Denbury Resources Uses CO2 to Dramatically Expand Montana Oil Production – [TEST] The Objective Standard

Denbury Resources has announced the startup of the first oil production project in Montana that uses the “enhanced oil recovery” technique of carbon dioxide (CO2) flooding.

In this process, CO2 is pumped underground into an oil-bearing rock formation. The CO2 mixes with the oil, releasing it from the surrounding rock, and the pressure from the injection pushes the oil up through a well (i.e., steel pipe) to the surface.

After more than $300 million dollars in investment and three years of development, the company expects to extend the life of Montana’s Bell Creek Oilfield by decades and to produce more than thirty billion barrels of additional oil there.

Engineers are now injecting CO2 4,500 feet below the surface into tiny oil-filled pores of a forty-foot-thick section of rock called the Muddy Sandstone. The pressure used to pump the CO2 into the ground moves the resulting mixture into adjacent wells (called “producers”), where it travels to the surface. On the surface, a facility separates the CO2 from the oil, sending the oil to a pipeline, and reinjecting the CO2 back into the ground, where it separates more oil from rock.

The CO2 supply comes from the Lost Cabin natural gas processing plant in Wyoming. The gas plant began operation in 1995 and originally vented waste CO2 into the atmosphere. In 2011, the plant operators began upgrading the facilities with CO2 capture technology, which now collects this previously useless exhaust for sale to oil producers.

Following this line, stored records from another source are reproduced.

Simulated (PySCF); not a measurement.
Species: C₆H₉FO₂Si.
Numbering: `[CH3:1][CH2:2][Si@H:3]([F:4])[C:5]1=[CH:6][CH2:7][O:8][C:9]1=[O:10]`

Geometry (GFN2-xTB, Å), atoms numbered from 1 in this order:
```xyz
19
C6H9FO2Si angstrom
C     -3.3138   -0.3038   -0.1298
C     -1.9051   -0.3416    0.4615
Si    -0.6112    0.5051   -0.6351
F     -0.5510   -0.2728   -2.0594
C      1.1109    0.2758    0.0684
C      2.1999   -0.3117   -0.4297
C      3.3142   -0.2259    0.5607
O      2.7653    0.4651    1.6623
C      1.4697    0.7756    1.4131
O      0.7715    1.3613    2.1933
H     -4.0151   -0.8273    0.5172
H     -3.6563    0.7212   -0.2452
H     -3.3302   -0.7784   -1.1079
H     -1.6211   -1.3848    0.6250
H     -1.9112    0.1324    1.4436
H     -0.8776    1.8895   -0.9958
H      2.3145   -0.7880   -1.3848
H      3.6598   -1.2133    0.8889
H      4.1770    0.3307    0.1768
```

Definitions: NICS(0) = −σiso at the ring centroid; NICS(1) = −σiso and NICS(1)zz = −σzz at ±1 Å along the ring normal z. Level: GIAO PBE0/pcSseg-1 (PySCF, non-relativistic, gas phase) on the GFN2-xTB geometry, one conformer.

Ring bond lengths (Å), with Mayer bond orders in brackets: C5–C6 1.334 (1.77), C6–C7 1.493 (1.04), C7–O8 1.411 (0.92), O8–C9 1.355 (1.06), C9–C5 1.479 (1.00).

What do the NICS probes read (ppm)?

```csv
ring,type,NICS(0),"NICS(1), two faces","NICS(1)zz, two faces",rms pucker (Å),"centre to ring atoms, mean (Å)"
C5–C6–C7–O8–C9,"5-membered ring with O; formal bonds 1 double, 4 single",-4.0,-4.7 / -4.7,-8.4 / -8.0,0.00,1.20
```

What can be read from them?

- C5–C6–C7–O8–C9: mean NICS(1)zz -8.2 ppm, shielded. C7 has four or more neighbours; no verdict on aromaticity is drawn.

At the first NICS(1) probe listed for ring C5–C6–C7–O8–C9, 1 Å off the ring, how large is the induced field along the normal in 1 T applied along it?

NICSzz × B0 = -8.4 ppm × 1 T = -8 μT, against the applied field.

Prior to the advancements enabled by Denbury Resources, the Bell Creek field was producing 975 barrels of oil per day. With the advancements, Bell Creek is expected to increase production to more than ten thousand barrels per day.

Congratulations to the innovative scientists, engineers, and businessmen of Denbury Resources. May they profit handsomely from this remarkable, life-serving technology.